Leggett Defends Liquor Authority Bill
Montgomery County executive said alcohol sales in the county can’t compete with Washington, D.C., or Prince George’s County where sports teams and large event venues are located
County Executive Ike Leggett
File photo by Aaron Kraut
Montgomery County Executive Ike Leggett on Monday night defended a state bill he has proposed to move the county’s embattled Department of Liquor Control (DLC) under the control of a liquor authority by saying the department’s annual profits are too important for the county to lose and that county businesses and event venues can’t compete with those in neighboring jurisdictions when it comes to alcohol sales.
Leggett made his comments to state legislators during a public hearing in Rockville on proposed legislation for the 2017 General Assembly Session, which starts in January. He said that Washington, D.C., which he described as a tourist town that’s home to professional baseball, basketball and hockey teams as well as large conventions, has an ability to attract people to alcohol-serving venues that Montgomery County doesn’t. He made a similar point about the draw of FedEx Field in Landover where the Washington Redskins play and the University of Maryland in Prince George’s County.
He said the county’s lack of such venues and that people were unlikely to leave conferences or sports venues to travel to Montgomery County for a drink impacts alcohol sales in the county compared to neighboring jurisdictions.
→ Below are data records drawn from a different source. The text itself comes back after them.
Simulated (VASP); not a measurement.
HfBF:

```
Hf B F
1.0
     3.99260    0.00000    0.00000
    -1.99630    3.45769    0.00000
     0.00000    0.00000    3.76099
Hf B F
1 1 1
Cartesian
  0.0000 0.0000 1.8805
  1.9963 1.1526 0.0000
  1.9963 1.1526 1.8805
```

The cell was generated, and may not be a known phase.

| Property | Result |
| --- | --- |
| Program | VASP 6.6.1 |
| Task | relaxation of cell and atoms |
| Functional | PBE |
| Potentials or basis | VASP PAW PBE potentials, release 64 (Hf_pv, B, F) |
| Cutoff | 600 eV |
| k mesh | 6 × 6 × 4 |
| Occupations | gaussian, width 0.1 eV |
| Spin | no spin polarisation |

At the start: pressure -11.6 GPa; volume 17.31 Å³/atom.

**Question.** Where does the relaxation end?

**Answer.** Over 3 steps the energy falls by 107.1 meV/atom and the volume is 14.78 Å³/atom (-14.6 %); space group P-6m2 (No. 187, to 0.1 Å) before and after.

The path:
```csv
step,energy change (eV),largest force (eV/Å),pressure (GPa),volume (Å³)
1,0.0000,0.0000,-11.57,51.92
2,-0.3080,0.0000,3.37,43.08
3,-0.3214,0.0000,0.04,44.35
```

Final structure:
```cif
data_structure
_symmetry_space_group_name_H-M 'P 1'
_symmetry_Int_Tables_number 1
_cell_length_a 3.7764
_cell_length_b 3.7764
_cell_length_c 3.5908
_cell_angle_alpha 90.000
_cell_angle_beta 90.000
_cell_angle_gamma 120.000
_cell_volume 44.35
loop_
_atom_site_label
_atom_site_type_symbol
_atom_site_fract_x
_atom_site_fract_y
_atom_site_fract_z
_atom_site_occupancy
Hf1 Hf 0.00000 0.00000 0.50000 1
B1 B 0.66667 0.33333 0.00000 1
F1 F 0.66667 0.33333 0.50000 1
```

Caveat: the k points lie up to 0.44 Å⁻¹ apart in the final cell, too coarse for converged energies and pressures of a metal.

He said privatizing the county’s alcohol business wouldn’t solve this problem, but would lead to budget issues because the county’s $5 billion annual operating budget is already constrained with more than 80 percent of the funds going to schools, debt service and public safety commitments. He said the county can’t afford to lose the $30 million in annual profits the DLC generates and that no one has offered a proposal that would make up the $30 million each year to enable privatization to take place.
The county has a lower rate of per capita wholesale alcohol deliveries to stores and restaurants—a tool to measure consumption—than other parts of the state, according to the state comptroller’s office. Critics of the DLC have pointed to that rate to say the state is losing sales tax revenue to D.C. and Northern Virginia because people are buying their alcohol across borders.
Leggett’s proposal would create an independent liquor authority, which he has said would put the DLC’s existing monopoly over the distribution of alcohol and retail sale of liquor under the control of a board of directors and management that could more nimbly direct the department without the restraints of direct government control. The authority would still transfer the DLC’s profits, which are partly used to pay off bonds, to the county.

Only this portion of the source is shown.